Intellectual Property in Common Law and Civil Law

Edited by Toshiko Takenaka

Drawing together the views and experiences of scholars and lawyers from the United States, Europe and Asia, this book examines how different characteristics embedded in national IP systems stem from differences in the fundamental legal principles of the two traditions. It questions whether these elements are destined to remain diverged, and tries to identify common ground that might facilitate a form of harmonization.
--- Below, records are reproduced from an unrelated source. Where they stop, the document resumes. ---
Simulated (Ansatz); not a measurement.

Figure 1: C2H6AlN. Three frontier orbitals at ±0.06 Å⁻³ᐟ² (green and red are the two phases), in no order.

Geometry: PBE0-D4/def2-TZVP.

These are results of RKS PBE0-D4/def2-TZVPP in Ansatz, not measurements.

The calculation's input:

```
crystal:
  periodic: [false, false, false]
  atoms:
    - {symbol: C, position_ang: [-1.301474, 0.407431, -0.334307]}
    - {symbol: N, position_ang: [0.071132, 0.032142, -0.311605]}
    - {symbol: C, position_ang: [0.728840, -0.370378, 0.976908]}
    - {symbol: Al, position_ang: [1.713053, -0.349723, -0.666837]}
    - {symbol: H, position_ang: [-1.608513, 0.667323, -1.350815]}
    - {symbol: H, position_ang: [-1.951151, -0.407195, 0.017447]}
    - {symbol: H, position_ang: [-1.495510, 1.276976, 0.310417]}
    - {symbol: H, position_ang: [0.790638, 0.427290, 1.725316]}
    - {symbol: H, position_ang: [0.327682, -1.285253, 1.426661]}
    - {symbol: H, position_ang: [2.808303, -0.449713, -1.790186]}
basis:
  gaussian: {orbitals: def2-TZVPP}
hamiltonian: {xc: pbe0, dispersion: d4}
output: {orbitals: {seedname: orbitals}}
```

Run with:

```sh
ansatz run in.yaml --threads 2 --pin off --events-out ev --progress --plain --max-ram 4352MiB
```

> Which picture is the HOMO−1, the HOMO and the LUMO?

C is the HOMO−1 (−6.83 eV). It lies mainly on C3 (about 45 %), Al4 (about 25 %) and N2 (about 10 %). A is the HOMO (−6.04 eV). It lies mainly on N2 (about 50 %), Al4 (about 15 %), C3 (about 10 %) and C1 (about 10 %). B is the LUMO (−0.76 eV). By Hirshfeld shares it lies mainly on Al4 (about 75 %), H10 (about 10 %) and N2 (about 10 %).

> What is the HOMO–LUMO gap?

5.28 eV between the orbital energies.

Chapter 4: The inventive step and cooperative harmonization

Amy L. Landers

Subjects: asian studies, asian law, law - academic, asian law, comparative law, intellectual property law


The legal concept of invention has deep historic and political roots. The principle that patents should be reserved for genuine contributions has been traced back as early as the 16th century. Although there are central consistencies among current systems, today the inventive step is marked by distinctions that arise from patent systems based on diverse doctrines, approaches, and economic policies. There is worldwide support for the inventive step’s existence. Unlike more controversial doctrines in intellectual property, there is a virtually uniform understanding that utility patents should not be granted for trivial advances. Currently, over one hundred nations and regions have implemented an inventive step requirement. As additional evidence of its acceptance, participants of the World Intellectual Property Organization’s (WIPO) efforts toward a worldwide Substantive Patent Law Treaty (SPLT), have achieved broad consensus in principle that an inventive step requirement warrants inclusion in the draft.